Grace Alexander was born in Indianapolis, where she attended,
and later taught, school for a number of years. From 1891-1903
she was a music critic and editorial writer for the Indianapolis
News. In 1904 she became a reader for the Bobbs-Merrill Company.
She wrote two romantic novels during her lifetime: Prince Cinderella,
set in New England, and Judith:
A Story of the Candle-Lit Fifties.
Judith is set in the fictitious Indiana village of Camden, located
on the Ohio River. Corydon, located in southern Indiana, is
the town Alexander based her book off of, a town she had visited
several times.
In the novel set in the 1850s, Alexander sets
up a love
triangle. A young woman comes back from traveling to find
the man she is to wed very ill. The fact that he is sick is bittersweet
as she does not want to marry him, yet does not want him
to
die.
To complicate matters, a new preacher from New England
comes to
town, and the young woman falls in love with him. The complexities
of love are intertwined with descriptions of Indiana.
Alexander writes with an admiration for the countryside.
In the beginning of Judith, one of the main characters
steps off
the
train that brings him from his hometown in New England.
Alexander chose
to use this opportunity to describe the Indiana landscape
from the newcomer’s perspective:
Fresh from
the bleak landscapes of New England, he thought
that he had never seen anything
so beautiful. In the whole
picture
was wealth and vividness
of color….
Clambering up the riverbank on
the right were the
wide, slow streets
of a little
old half-southern
town, peaceful, bowery.
East, west, and north of the town
purple hills, gently
rising from yellow, kingly cornfields,
from swelling upland pastures
and from thick orchards,
shut out the world and its confusion
(2).
The differences between the New England landscape and Indiana
are rooted in society. New England was well established
from years
of humankind molding the land. The early settlers of
America resided in New England, tearing
out the trees and
setting up
villages,
towns, and later, cities. Indiana was going through those
stages in the 1850s. The environment of Indiana was going
through
changes due to the increasing amount of people calling
it home. At this
time in history, however, Indiana still kept some of
its original natural beauty.
Later in the novel, Alexander gives a detailed description
of what people planted in their gardens in the 1850s:
…
tall, tangled flower-gardens, with their vivid masses of
bloom, their stately procession through the seasons of
fragrant eglantine,
blushing peonies, tawny lilies, spotted flags and flaunting
hollyhocks, and their humble neighbors: clove pinks, marigolds
and love-in-the-mist.
From these gardens the girl had once plucked many a nosegay… (13).

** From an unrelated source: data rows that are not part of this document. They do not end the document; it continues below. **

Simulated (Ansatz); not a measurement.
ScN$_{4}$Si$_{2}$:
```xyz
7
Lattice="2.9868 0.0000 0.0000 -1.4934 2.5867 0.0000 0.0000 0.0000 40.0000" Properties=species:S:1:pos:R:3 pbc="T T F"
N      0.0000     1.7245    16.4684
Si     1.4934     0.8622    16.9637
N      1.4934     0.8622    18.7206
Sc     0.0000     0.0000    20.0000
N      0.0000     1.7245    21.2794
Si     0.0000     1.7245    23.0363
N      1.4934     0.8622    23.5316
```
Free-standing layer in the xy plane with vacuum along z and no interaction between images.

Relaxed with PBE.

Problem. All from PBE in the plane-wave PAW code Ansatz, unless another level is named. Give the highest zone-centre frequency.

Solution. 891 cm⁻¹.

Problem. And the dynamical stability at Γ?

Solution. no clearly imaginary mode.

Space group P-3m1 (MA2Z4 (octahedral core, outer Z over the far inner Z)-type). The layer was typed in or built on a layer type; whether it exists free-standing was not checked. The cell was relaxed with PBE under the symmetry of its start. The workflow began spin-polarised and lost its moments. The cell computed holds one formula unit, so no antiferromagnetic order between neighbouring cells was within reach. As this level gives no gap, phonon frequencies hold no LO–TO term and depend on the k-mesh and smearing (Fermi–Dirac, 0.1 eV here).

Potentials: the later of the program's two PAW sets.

Eglantines (Rosa eglanteria) are small bushy roses.
Today, they are rare, and hard to find in gardens or flower
shops. Love-in-the-mist
(Nigella damascena) is no longer found in Indiana.
Even plants cannot escape the clutches of society.
Many ships could be seen cruising up and down the Ohio River,
where the farming community of Camden was situated:
…
he saw a cow chewing her cud and swishing her tail in a
serene saunter: a high billowy load of hay grudging the
driver his seat
and drawn at a snail’s pace by stout mules;
an ancient carryall; and beyond, on the river,
steamboats and packets
on their way to
and form the larger ports of Cincinnati and Louisville
(38).
In the 1850s, and today, Indiana is mainly an agricultural state, and to see cows chewing cud and hay transported
is no rare site.
Other things that were not out of the ordinary to
see in Indiana are included in the next passage:
Winding past low, white farm-houses quite overshadowed
by great red barns and past sentineled corn-fields strewn
with golden
pumpkins, [the wagon] climbed long, gradual, beech-brown
slopes to upland
meadows, across which flocks of sheep, like gray, drifting
clouds, grazed on succulent herbs spared by the frost;
steadily on and
up it led into a remote, hill bound solitude (40).
Although scenes like this are common in the 1850s
and today, some differences exist. In the 1850s, Indiana still
was
spread out, as far as humanity was concerned.
Miles and miles separated villages, and even farmhouses, while in today’s
society farms and cities are butting heads more and more. Farmland
is being sold
off to make way for shopping complexes, churches, and
housing
complexes. In the present
day, the big
red barn is elusive, and the conventional white farmhouse is replaced
by modern accommodations.
Throughout the novel Alexander sprinkles in tidbits about the landscape
of Indiana. Each time she describes the beauty she has witnessed first
hand,
the reader can
tell that she has an admiration for what surrounds her.
--CJN
Sources:
Alexander, Grace. Judith: a Story of
the Candle-lit Fifties. Indianapolis: Bobbs-Merrill Co.,
1906.
---. Prince Cinderella. Indianapolis:
Bobbs-Merrill Co., 1921.
Banta,
RE. Indiana Authors and Their Books.
Crawfordsville, IN: Wabash College
UP, 1949.
Vanausdall,
Jeanette. Pride and Protest: The
Novel in Indiana. Indianapolis: Indiana
Historical
Society, 1999.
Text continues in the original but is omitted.